While all four poets earned significant measures of celebrity, in large part due to their dramatic collaborations, "Poe" has come to stand as the sign of the poet to which the poetesses' practices are ascribed, and this study inquires into the riddle of remembered and forgotten names. The reflexive intimacy of their exchanges makes it impossible to extricate genius from mimicry, or expression from quotation, in any of these authors' work. Poe's readings of poetesses became the poems he wrote; and poetesses' readings of Poe became the poems they wrote. In reading poetesses, then, Poe wrote himself, and in reading Poe, poetesses wrote themselves. While the process was fully transactional, however, the results were not symmetrical. For in writing themselves, poetesses wrote Poe into cultural memory, whereas in writing himself, Poe wrote poetesses into the dustbins of history. Because gendered understandings of poetry in the antebellum period and beyond have attributed distinct practices and capacities to male and female poets, Osgood, Whitman, and Oakes Smith circulated as literary commodities and consumers regardless of how much poetry they produced; and Poe circulated as a literary producer regardless of how much women's poetry he consumed, or how extensively he commodified himself. This is not to say that readers have conspired to bury talented poetesses, but rather that the terms of reception so shaped the terms of poetic production that the poetesses had to render their work ephemeral, even against their will, because existing conditions required it.

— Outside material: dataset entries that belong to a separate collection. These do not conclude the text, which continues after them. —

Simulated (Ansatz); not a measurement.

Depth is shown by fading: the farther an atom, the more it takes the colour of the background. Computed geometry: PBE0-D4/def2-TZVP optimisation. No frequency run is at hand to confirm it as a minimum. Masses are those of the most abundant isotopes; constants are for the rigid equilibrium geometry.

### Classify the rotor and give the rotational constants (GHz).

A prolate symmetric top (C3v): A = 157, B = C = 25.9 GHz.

In spite of the asymmetry of these exchanges and their legacy, writing as one's "self" under these conditions meant writing as the other. For this reason, celebrating these writers for being "themselves," or condemning them for not being able to find or transmit their "true voices" misses the point in a way that fundamentally misreads nineteenth-century poetic culture. By championing particular voices as authentic, we rescue individual figures at the expense of understanding a literary culture in which voice is not easily attributable. Paradoxically, the search for authentic women's voices has rendered the cultural work of poetesses largely illegible, and has significantly limited readings of Poe and other nineteenth-century American poets.5

I will argue that Osgood, Whitman, and Oakes Smith have been forgotten not, or not only, because twentieth-century critics have discriminated against women's voices, nor because a modernist sensibility has supplanted an earlier sentimental aesthetic that the critic must recover and render comprehensible. Rather, the uncanny affinity between poetesses and lyric media marked them as vehicles of cultural transmission. Instead of inscribing their future reception under their proper names, the poetesses grounded their "fictions of form" in ephemerality, self-dissolution, and ventriloquy.6 While erasing the author's signature, these disappearing or indecipherable forms nevertheless served as powerful transmitters of ideas. Indeed, the practices of poetesses became so wholly identified with the genre of poetry that their influence lives on anonymously, not as canonical poetry's opposite, but as its generic underpinning.7 Poe stood among the women writers as one who sought to harness their receptive powers and upstage their popular success by performing a more authentic relation to feminine traditions of mediumship, one that was at once more estranged and more derivative. By establishing his imitation of the feminine as superior to women's own impersonations, Poe's literary survival comes at the expense of his female contemporaries, but their work nevertheless lives on in his name.8 While this is a book on Poe, then, I understand "Poe" to be a reversal or mirroring of the type of the poetess; he is a figure to which the transactions among a circle of poets is ascribed, and through which poetic conventions of romantic exchange survive in a crystallized form.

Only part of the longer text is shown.